But one will also likely see effects working in the other direction.  There might be an increase in spouses (wives usually) who choose to stay home longer to raise their children, or an increase in those who decide to retire earlier than they would have before, or an increase in the average time between jobs by those who lose or quit from one job before they take another, and other such impacts.  Such impacts are not negative in themselves, if they reflect choices voluntarily made and now possible due to a $12,000 annual grant.  But they all would have the effect of reducing GDP, and hence the tax revenues that follow from some level of GDP.

There might therefore be both positive and negative impacts on GDP.  However, the impact of each is likely to be small, will mostly only develop over time, and will to some extent cancel each other out.  What is likely is that there will be little measurable change in GDP in whichever direction.

e)  Other Taxes

Fifth, Yang would institute other taxes to raise further amounts.  He does not specify precisely how much would be raised or what these would be, but provides a possible list and says they would focus on top earners and on pollution.  The list includes a financial transactions tax, ending the favorable tax treatment now given to capital gains and carried interest, removing the ceiling on wages subject to the Social Security tax, and a tax on carbon emissions (with a portion of such a tax allocated to the $12,000 grants).

What would be raised by such new or increased taxes would depend on precisely what the rates would be and what they would cover.  But the total that would be required, under the assumption that the amounts that would be raised (or saved, when existing government programs are cut) from all the measures listed above are as Yang assumes, would then be between $500 and $800 billion (as the revenues or savings from the programs listed above sum to $2.2 to $2.5 trillion).  That is, one might need from these “other taxes” as much as would be raised by the proposed new VAT.

But as noted in the discussion above, the amounts that would be raised by those measures are often likely to be well short of what Yang says will be the case.  One cannot save $500 to $600 billion in government programs for the poor and near-poor if government is spending only $285 billion on such programs, for example.  A more plausible figure for what might be raised by those proposals would be on the order of $1 trillion, mostly from the VAT, and not the $2.2 to $2.5 trillion Yang says will be the case.

C.  An Assessment

Yang provides a fair amount of detail on how he would implement a universal basic income grant of $12,000 per adult per year, and for a political campaign it is an admirable amount of detail.  But there are still, as discussed above, numerous gaps that prevent anything like a complete assessment of the program.  But a number of points are evident.

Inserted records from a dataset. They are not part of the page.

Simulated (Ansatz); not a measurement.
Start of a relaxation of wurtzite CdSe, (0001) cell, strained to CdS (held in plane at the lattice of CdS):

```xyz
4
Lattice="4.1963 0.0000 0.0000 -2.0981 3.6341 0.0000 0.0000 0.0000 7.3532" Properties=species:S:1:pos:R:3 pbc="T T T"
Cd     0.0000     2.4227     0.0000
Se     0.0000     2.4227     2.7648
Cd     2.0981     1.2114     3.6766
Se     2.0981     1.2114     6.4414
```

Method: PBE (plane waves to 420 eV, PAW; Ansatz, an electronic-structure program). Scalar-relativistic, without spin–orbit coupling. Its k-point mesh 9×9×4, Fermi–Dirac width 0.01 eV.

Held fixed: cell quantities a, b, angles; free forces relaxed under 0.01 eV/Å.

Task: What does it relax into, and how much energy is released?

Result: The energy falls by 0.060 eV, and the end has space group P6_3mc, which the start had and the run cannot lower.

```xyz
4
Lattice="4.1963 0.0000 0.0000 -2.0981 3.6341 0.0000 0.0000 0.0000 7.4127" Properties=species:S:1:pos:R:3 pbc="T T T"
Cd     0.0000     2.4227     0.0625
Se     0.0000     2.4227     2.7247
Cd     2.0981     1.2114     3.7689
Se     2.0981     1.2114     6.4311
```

To start, the figures provided are not always plausible.  The math just does not add up, and for someone who extolls the need for good math (and rightly so), this is disappointing.  One cannot save $500 to $600 billion in programs for the poor and near-poor when only $285 billion is being spent now.  One cannot assume that the economy will jump immediately by 12.5% (which even the Roosevelt Institute model forecasts would only happen in eight years, and under a scenario that is the opposite of that of the Yang program, and in a model that few economists would take as credible in any case).  Even if the economy did jump by so much immediately, one would not see an increase of $800 to $900 billion in federal tax revenues from this but rather more like half that.  And other such issues.

But while the proposal is still not fully spelled out (in particular on which other taxes would be imposed to fill out the program), we can draw a few conclusions.  One is that the one group in society who will clearly not gain from the $12,000 grants is the poor and near-poor, who currently make use of food stamp and other such programs and decide to stay with those programs.  They would then not be eligible for the $12,000 grants.  And keep in mind that $12,000 per adult grants are not much, if you have nothing else.  One would still be below the federal poverty line if single (where the poverty line in 2019 is $12,490) or in a household with two adults and two or more children (where the poverty line, with two children, is $25,750).  On top of this, such households (like all households) will pay higher prices for at least some of what they purchase due to the new VAT.  So such households will clearly lose.

Furthermore, those poor or near-poor households who do decide to switch, thus giving up their eligibility for food stamps and other such programs, will see a net gain that is substantially less than $12,000 per adult.  The extent will depend on how much they receive now from those social programs.  Those who receive the most (up to $12,000 per adult), who are presumably also most likely to be the poorest among them, will lose the most.  This is not a structure that makes sense for a program that is purportedly designed to be of most benefit to the poorest.

For middle and higher-income households the net gain (or loss) from the program will depend on the full set of taxes that would be needed to fund the program.  One cannot say who will gain and who will lose until the structure of that full set of taxes is made clear.  This is of course not surprising, as one needs to keep in mind that this is a program of redistribution:  Funds will be raised (by taxes) that disproportionately affect certain groups, to be distributed then in the $12,000 grants.  Some will gain and some will lose, but overall the balance has to be zero.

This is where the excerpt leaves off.